It doesn't compare, on
first read, to the original -- an eternal problem with sequels
is that the characters and setting is known, and the element
of freshness of the first installment is gone. But the art is
phenomenal -- Miller has progressed more than perhaps any mainstream
comic artist save Bill Sienkiewicz. His composition and bizarre,
distorted line and perspective are breathtaking to look at, and
inimitable enough that he hasn't spawned imitators, so seeing
it still feels new. He's more an iconographer than an artist,
and I mean this absolutely as a compliment. Lynn Varley deserves
her name on the cover in big letters, too: her colors and shadings
are tremendous and add an almost Catholic dimension to Miller's
splash pages. His figures dominate the center and draw the eye,
and her colors make them resemble some sort of alternate version
of votive candles with Wonder Woman playing the role of the Virgen
de Guadalupe.
The story, on the other
hand, has flaws. It delivers what the fans want (and sure, I
count myself in that number): Batman is an utter badass. All
the heavy hitters make an appearance. We get a pair of terrific,
menacing villains. There's a bunch of fascinating plot points
(the Atom, his memory and identity destroyed, trapped in a petri
dish; the Flash, forced to run like a hamster in a treadmill
to power the West Coast; the inventive slang of the Batboys).
And there's lots of entertaining black humor (various riffs on
the media, including the hilarious "Super Giant Manga Big
News"; cameos by a thinly veiled George Will and other professional
pundits; the president's cabinet all having corporate sponsorships
instead of names). But still, the story seems a tad disjointed;
characters appear and disappear, with fantastic introductions
but little explicatory background and no follow-up (the faux-Joker;
the Hawkchildren). There's an assumption of geekiness that, while
justified on, say, my part, may not appeal to the casual reader
that's so necessary for the mass-market legitimization of comics,
of which books like this should be the vanguard; assuming an
encylcopedic familiarity with the characters (and the subsequent
oh-cool frisson when they appear) doesn't work with the average
reader. There's a strange continuum of characterization; while
it's nice to see the Question turned into Rorschach -- considering
Rorschach was supposed to be the Question to begin with -- it's
rather disorienting to hear Braniac and the Martian Manhunter
talking like street thugs from the Bronx. And most of all, like
a lot of the current comics avant, it mistakes a fashionable,
quasi-cynical anti-Americanism for political sophistication.
Sure, I'm a big fan of America-bashing, Republican-blaming, and
fascism-decrying, but like "The Authority", "DK2"

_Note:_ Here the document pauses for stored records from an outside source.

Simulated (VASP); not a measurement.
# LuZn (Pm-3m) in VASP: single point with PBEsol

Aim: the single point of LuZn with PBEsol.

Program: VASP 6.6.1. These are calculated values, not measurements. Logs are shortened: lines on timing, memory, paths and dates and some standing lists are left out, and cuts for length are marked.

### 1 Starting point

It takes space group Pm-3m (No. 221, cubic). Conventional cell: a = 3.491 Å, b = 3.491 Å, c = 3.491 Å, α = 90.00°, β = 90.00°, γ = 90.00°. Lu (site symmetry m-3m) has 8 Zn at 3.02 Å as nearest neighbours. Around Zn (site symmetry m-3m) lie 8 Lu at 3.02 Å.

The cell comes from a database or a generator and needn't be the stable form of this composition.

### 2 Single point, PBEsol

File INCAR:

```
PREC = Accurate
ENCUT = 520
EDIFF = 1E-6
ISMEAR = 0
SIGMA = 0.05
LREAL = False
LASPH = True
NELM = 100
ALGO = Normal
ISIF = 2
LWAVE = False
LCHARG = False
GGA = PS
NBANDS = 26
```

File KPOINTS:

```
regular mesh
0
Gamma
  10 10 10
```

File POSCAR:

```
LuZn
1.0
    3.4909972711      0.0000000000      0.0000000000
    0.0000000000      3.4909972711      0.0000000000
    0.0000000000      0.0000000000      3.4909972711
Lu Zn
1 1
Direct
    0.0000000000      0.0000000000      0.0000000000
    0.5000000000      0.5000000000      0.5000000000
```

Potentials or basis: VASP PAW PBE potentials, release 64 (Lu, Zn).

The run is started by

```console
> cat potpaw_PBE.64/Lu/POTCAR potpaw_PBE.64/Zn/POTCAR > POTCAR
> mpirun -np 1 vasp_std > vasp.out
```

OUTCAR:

has a certain political naivety that allows the authors to seem
sophisticated (the fightin' liberal stance never goes out of
style) without having to really think outside the "find
the guy responsible and punch him" paradigm that have been
at the heart of comics since the 1930s.
Don't get me wrong; I
really enjoy the book and will certainly get the third issue,
and I feel certain it will be one of the best, if not the best,
book of the year. And I'd certainly rather see this sort of plot
than the content-free writing of comics in the '80s or the reactionary
politics of comics inthe '60s. But until creators grow up a little,
allow themselves some command over moral ambiguity and sophisticated
characterization, and learn not to be, as George Carlin puts
it, "nothing more than cheerleaders attached to a specific,
wished-for outcome", we'll still be able to count the truly
great comics writers on the fingers of one of Homer Simpson's
hands.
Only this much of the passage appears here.